Portfolio Update April: Facebook and Amazon lead markets to an all-time high

Major equity gains and forex movements underpin portfolio NAV growth of 3.5%



After a surging first quarter, the stock market maintained its strong momentum right throughout April. Records continued to tumble as the major indices notched up their best four-month start to a year in 20 years. In the process, both the S&P 500 and NASDAQ recorded their highest ever closing prices.

US markets received a positive lead at the beginning of the month courtesy of upbeat manufacturing data out of China that showed the world’s second largest economy may be starting to stabilise. It shouldn’t be forgotten just how much the Chinese government has at stake ensuring its economy bounds along, so we’re expecting further intervention at the slightest hint of slowing growth. This bodes well as a backdrop to support US equities.


On the topic of China, it is little surprise trade negotiations between the two economic superpowers is dragging on and on…and on. At least neither party appears to have put their foot in their mouth at this stage – with progress being made. Nevertheless, it’s hard but not to think a ‘perfect’ outcome is priced into markets already. Although that does make us wonder, could the old adage of buy the rumour, sell the news eventually ring true?


The US economy also continued to show signs of resilience as we’ve forecast for some time now. Jobs growth has continued to trend at a high pace, while consumer spending levels also increased during February and March. In what was perhaps the strongest sign yet pointing to a strong outlook, economic growth during the first quarter surprised to the upside with a reading of 3.2%.

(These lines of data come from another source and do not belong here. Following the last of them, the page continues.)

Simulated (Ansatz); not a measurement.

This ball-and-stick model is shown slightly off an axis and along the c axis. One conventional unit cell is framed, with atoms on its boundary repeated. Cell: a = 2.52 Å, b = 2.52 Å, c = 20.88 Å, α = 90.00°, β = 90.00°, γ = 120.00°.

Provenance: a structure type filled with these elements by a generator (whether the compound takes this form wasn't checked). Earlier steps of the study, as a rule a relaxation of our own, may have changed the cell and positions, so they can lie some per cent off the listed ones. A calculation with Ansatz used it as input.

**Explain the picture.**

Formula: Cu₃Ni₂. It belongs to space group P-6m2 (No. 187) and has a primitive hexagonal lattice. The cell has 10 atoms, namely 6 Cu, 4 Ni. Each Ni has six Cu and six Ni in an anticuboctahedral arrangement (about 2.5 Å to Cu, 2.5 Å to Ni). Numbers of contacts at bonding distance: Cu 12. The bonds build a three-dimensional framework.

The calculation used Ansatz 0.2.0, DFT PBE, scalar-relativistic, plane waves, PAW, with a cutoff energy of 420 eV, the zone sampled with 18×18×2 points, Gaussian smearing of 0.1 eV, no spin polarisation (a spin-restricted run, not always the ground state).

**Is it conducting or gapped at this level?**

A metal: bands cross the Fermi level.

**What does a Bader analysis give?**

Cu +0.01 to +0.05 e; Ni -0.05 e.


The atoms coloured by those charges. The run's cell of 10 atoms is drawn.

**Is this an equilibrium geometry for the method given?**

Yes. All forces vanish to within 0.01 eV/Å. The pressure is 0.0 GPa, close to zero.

Meanwhile, inflation is still subdued, which is what we expect to continue for some time. This is also supporting the Federal Reserve’s neutral if not cautious stance – you can all but rule out any drastic moves at this stage, otherwise it’s a sure thing President Trump will have some choice words to say on the matter.


Heavyweights make their mark


Around three quarters of companies that reported earnings during April beat consensus forecasts. With most of those reporting among the market’s largest stocks, it served as a strong catalyst behind April’s indices gains and a boost in investor sentiment.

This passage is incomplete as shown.